Fossil fuel subsidies jeopardize private capital by masking the true risk of investing in potentially stranded assets, Carbon Tracker Initiative CEO Anthony Hobley said Friday during a side event at the United Nations climate summit in Paris.
By reducing the cost that fossil companies would otherwise pay for capital, subsidies also tilt the playing field against clean and green financing, he added.
Carbon Tracker’s financial analysts have developed the concept of a fossil fuel risk premium to reflect the factors that could affect future demand for fossil products, including the growing success and falling cost of clean technology, the rising cost of fossil exploration and extraction, energy efficiency, and global climate policy.
“This is a risk premium that many in the energy markets do not see, and subsidies are one factor masking the true fossil fuel risk premium,” Hobley told participants. “Financial market professionals are ultimately concerned about risks and rewards, and they only put money into a coal mine or an oil or gas field if they think the potential reward exceeds the risk.” Masking market realities “makes it more likely that project will go ahead.”
He identified the Powder River Basin in the United States and the Seaborne coal market in Australia as industry segments that depend heavily on subsidies. In a scenario where fossil fuels that exceed a global carbon budget must stay in the ground, “there’s a higher correlation between high-cost projects that are receiving production subsidies and those that sit above the 2º threshold,” he added.
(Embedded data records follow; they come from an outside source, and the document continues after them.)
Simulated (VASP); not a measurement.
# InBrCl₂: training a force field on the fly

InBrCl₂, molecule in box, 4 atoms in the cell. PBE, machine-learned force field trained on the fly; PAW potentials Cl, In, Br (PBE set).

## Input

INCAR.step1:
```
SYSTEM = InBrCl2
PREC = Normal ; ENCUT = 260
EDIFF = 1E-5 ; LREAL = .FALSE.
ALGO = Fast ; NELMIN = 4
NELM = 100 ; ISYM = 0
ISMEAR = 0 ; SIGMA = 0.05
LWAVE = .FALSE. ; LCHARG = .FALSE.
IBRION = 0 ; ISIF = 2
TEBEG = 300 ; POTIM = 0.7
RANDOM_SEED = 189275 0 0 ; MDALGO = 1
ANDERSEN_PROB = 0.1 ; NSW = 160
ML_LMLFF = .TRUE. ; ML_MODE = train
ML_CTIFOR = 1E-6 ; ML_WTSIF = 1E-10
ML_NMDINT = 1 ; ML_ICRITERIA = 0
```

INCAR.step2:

Earlier in the session, Overseas Development Institute Research Fellow Shelagh Whitley noted that, while movements promoting fossil fuel disclosure and divestment have made great strides, they have little or no impact on the 70% of global fossil fuel production that is government-owned. “A number of these companies may not have the same disclosure requirements, and they may not be listed on a stock exchange,” she said. So it will be important to determine how and whether they can be influenced to shift out of fossil fuels, and whether they can play a role in building a green economy.
Public finance plays a major role in the international fossil trade, Whitley added, with Japan, China, and the United Kingdom providing support to more than 30 countries. Many state-owned enterprises in the fossil sector might benefit from double- or triple-dipping by receiving direct support and possibly public financing from their own governments, then collecting national subsidies in the countries where they operate.
ODI also produced 15 case studies of countries that had attempted fossil fuel subsidy reform. While 13 of the studies focused on consumption subsidies, the researchers looked at efforts to shift producer tax breaks in the Canadian tar sands/oil sands, as well as subsidies for Germany’s coal industry.
Whitley reminded the group that the discussion of subsidies is a double-edged sword. “It’s important to keep in mind that this is not just about subsidies possibly causing perverse effects or adverse conditions because they’re being dedicated to fossil fuels,” she said. “All the tools we highlight in our research could just as easily be used in the energy transition” to support clean energy and energy efficiency.
For example, in her campaign for the Democratic presidential nomination in the United States, ex-Secretary of State Hillary Clinton proposed a $30 billion package of public funding to support a just transition in coal communities in Appalachia. The plan contains the kind of complementary measures that “can help support job development, job creation, and new business creation in a region that is moving away from coal mining.”
In a Thursday release at the conference, meanwhile, Oil Change International revealed that Australia, Canada, France, Germany, Italy, Japan, the United Kingdom and the U.S. collectively spend $80 billion per year on fossil subsidies, 40 times as much as they’ve pledged for global climate finance in support of the Paris agreement.
“Eliminating fossil fuel subsidies could be a massive double win,” said senior campaigner Alex Doukas. “It would stop a huge waste of public money that’s driving the climate crisis, while at the same time freeing up money that can help poor countries adapt to the impacts of climate change and make the shift to renewable energy.”